From left to right: Rustam Diarov, Evgeny and Olga Ivanov, Sergey Klikunov
An Appeal in the City Astrakhan Upheld Prison Sentences for Four Jehovah's Witnesses, Including a Woman
Astrakhan RegionOn March 3, 2022, the Astrakhan Regional Court upheld the harsh sentence for Jehovah's Witnesses: 8 years in prison for Yevgeniy Ivanov, Rustam Diarov and Sergey Klikunov, and 3.5 years in prison for Ivanov's wife, Olga.
Four believers were detained and placed in a temporary detention center in June 2020 during mass searches. After that, the men were imprisoned in a pre-trial detention center. Olga Ivanova spent about a year and a half under house arrest, and then waited 4 months for an appeal decision while in a pre-trial detention center.
At the hearings in the first instance - the Trusovsky District Court of Astrakhan - dozens of defense witnesses indicated that extremism was alien to the defendants. The prosecutor, in turn, refused to question 20 prosecution witnesses, which limited the right of believers to a full and objective study of the circumstances of the case.
The prosecution strategy was reduced to proving that the defendants belonged to the religion of Jehovah's Witnesses. At the same time, as stated by the Russia’s Government, religion itself is not prohibited. In reality, the security forces do not distinguish between the constitutional right to freedom of religion and participation in the activities of an organization banned by the court. The believers insist on their innocence and intend to appeal the verdict in cassation, as well as in international instances.

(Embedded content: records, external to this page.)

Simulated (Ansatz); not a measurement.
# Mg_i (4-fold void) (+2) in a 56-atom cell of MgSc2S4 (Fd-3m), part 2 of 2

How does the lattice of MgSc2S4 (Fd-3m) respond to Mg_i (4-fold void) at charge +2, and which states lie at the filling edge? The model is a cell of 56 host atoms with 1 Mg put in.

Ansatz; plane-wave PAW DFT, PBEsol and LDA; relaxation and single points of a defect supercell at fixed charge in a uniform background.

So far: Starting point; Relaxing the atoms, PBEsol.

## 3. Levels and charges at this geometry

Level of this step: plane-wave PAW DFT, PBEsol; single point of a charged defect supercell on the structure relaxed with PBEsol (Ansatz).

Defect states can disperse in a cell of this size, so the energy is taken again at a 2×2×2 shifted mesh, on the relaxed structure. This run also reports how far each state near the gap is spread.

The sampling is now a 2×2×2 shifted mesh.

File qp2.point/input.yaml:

Anna Safronova from Astrakhan, who had previously been involved in the case of Ivanov and others as a witness, was also sent to jail in January 2022 by a harsh court decision only for peaceful religious beliefs — she was sentenced to 6 years in prison.
The persecution of Jehovah's Witnesses in Russia causes great resonance in the legal community. The Supreme Court of the Russian Federation, the ECHR, the Committee of Ministers of the Council of Europe, the UN Working Group on Arbitrary Detention are just some of the organizations condemning the repression of Jehovah's Witnesses.